I'm also joined by the following officers, Phil Gallagher, our Interim Chief Executive and President of Electronic Components, Tom Liguori, Chief Financial Officer, Ken Arnold, Chief People Officer, Mike McCoy, General Counsel, Ken Jacobson, Corporate Controller, and Darrel Jackson, our Corporate Secretary, who will act as Secretary of the meeting. Also joining us today from KPMG, our independent auditor, Pat Ford, who is our global partner, along with Jason Snyder and Matt Pucerich. They are available to respond to shareholders' questions concerning Avnet's financial statement. Andrew Wilcox, who has been appointed to act as the Inspector of Elections for this meeting. A copy of the oath to fulfill the duties of Inspector of Elections, faithfully signed by Mr. Wilcox, will be attached to the minutes of this meeting.
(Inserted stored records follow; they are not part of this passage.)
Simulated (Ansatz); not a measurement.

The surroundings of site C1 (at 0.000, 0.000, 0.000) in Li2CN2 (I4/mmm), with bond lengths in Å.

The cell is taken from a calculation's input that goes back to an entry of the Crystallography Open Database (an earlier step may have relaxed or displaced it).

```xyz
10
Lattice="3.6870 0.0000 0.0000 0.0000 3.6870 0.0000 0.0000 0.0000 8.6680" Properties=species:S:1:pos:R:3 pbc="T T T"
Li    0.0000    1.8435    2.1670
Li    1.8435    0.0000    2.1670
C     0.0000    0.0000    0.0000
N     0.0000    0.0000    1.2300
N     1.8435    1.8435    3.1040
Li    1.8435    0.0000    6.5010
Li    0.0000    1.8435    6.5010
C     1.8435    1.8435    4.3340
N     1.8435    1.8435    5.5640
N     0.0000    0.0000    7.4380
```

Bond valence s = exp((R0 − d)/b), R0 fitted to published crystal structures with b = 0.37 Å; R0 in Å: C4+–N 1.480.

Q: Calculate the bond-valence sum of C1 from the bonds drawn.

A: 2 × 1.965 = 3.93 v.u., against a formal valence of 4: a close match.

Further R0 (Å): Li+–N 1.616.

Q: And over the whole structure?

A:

Only shareholders of record as of the record date, September 18, 2020, or their proxy holders, are entitled to attend the meeting, either in person or virtually, to vote at this meeting and to ask questions during the meeting. For those of you who are attending in person, each of you should have registered at the desk as you entered the meeting. If you have not, would you please step over to the desk and sign in to register? Upon entering the meeting, you should have received an agenda and the Rules of Conduct for this meeting. If you are attending virtually, the agenda is shown in the top right side of your screen, and the Rules of Conduct can be accessed by clicking the link in the lower right side of your screen.
To conduct an orderly meeting, I will follow the agenda as set out, and I ask that you abide by the meeting rules of conduct. Thank you for your cooperation. I would now like to ask Mr. Jackson, the Corporate Secretary, to advise us as to the delivery of the notice of meeting. Mr. Jackson?
Mr. Chair, Mr. Chair, by order of the Board of Directors, notice of this meeting was given to all shareholders of record at the close of business on September eighteen, twenty twenty, the record date. The secretary has delivered an Affidavit of Distribution from Broadridge, establishing that notice of this meeting was duly given. A copy of the notice of meeting and the affidavit will be incorporated into the minutes of this meeting.
Next, we need to determine the shares represented at the meeting in person, virtually, or by proxy, are sufficient to constitute a quorum for the purpose of transacting business. Mr. Jackson, do you have a report?
Yes, Mr. Chair. As of the record date, there were approximately 99 million shares of common stock outstanding and entitled to vote at this meeting. We were informed by Mr. Wilcox, the independently appointed Inspector of Elections, that there are represented at the meeting 92,585,553 shares, or approximately 93.6% of the shares entitled to vote at this meeting. As a result, a quorum is present.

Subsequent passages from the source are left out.